Which all seems quite reasonable, yet I can't shake the idea that vetting a person is a very different proposition from vetting an animal. Regardless of how many common elements exist between the two enterprises - checking on health records, behavioral predispositions, working style - I wonder if our modern obsession with getting everything "right" is causing us to overlook what matters most.

Ben Carson is the latest politico to chafe under the spotlight. His response is reactive recoiling, complaining that he is being scrutinized to an unprecedented extent. Really? Just look at the background checks performed on Barack Obama, Donald Trump, Bill and Hillary Clinton, George W. Bush, Marco Rubio and countless others whose lives have been examined to a degree that even the sanest person would find maddening. As fellow GOP presidential candidate Mike Huckabee said on Morning Joe: "This is part of the process. This ain't bean bag, as we say." I don't mean to imply that the process of vetting should be discarded. How else could we discover discrepancies between political proclamation and actual practice, or learn of real lapses in character that could have profound implications if left uncovered?

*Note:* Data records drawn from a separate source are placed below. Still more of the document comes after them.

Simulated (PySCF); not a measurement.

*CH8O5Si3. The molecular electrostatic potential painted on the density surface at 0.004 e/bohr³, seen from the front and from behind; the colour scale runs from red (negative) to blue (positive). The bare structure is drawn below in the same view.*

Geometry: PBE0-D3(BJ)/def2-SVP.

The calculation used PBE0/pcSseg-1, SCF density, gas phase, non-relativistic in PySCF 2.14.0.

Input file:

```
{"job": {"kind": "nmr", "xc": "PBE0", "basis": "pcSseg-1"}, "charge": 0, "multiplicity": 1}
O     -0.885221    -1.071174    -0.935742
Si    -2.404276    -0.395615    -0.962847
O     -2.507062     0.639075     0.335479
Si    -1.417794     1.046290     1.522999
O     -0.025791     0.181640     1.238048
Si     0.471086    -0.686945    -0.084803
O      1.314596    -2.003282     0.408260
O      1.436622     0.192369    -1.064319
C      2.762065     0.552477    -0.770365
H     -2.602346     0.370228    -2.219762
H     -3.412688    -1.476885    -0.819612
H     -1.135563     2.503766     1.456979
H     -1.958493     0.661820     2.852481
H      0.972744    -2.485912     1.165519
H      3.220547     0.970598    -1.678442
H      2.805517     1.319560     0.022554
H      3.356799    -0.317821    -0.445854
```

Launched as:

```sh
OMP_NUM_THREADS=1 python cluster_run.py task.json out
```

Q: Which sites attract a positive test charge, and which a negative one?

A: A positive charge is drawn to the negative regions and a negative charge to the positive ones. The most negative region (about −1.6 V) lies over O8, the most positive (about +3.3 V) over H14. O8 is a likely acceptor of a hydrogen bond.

But we may be reaching a watershed moment where the benefits of proper vetting are overshadowed by a zealous desire to either ordain perfection or, more frequently, find fault. When the media itself starts questioning the practice, you know something is afoot. This growing unease with vetting is potentially problematic. While it is perfectly reasonable to ask Jeb Bush about his history of working with state legislatures, do we really need to know what he thinks of fantasy football gambling? Worse yet, when the vetting process amplifies a past incident that is salacious but non-character destroying or non-criminal in nature, it turns attention away from the candidate and toward the questioner. It undermines the process itself and if the process is discounted, it erodes the faith people have in the very thing designed to help them avert disaster. Further, it opens the door to all kinds of shady characters and crackpots grabbing for power unencumbered by fear of their true selves being exposed. A lack of faith in reasonable, focused vetting hurts today and, without question, hurts the future.

So how do we reasonably examine a Presidential candidate, business leader or even the person we entrust with caring for our children while we are out of the house? Well, one's prior history does hold value, as does gaining an understanding of a candidate/applicant's views on topics most relevant to the role sought. In other words, does what you say line up with what you do and support what you once did? There are other highly relevant factors that one's history and beliefs can uncover; factors like resiliency, transparency, fairness, compassion and wisdom. Factors relevant and vital to any role, especially roles where the lives and welfare of the many rest in the hands of the few.

So yes, vetting is here to stay as a necessary evil, an evil no one chooses to encounter. We are, each of us, owners of something in our past we'd rather not see come to light. Something that may have shaped who we are but does not express the full sum of what we are today. Dig up what matters to the job one seeks and refrain from doing more. After all, let he who is without sin cast the first stone.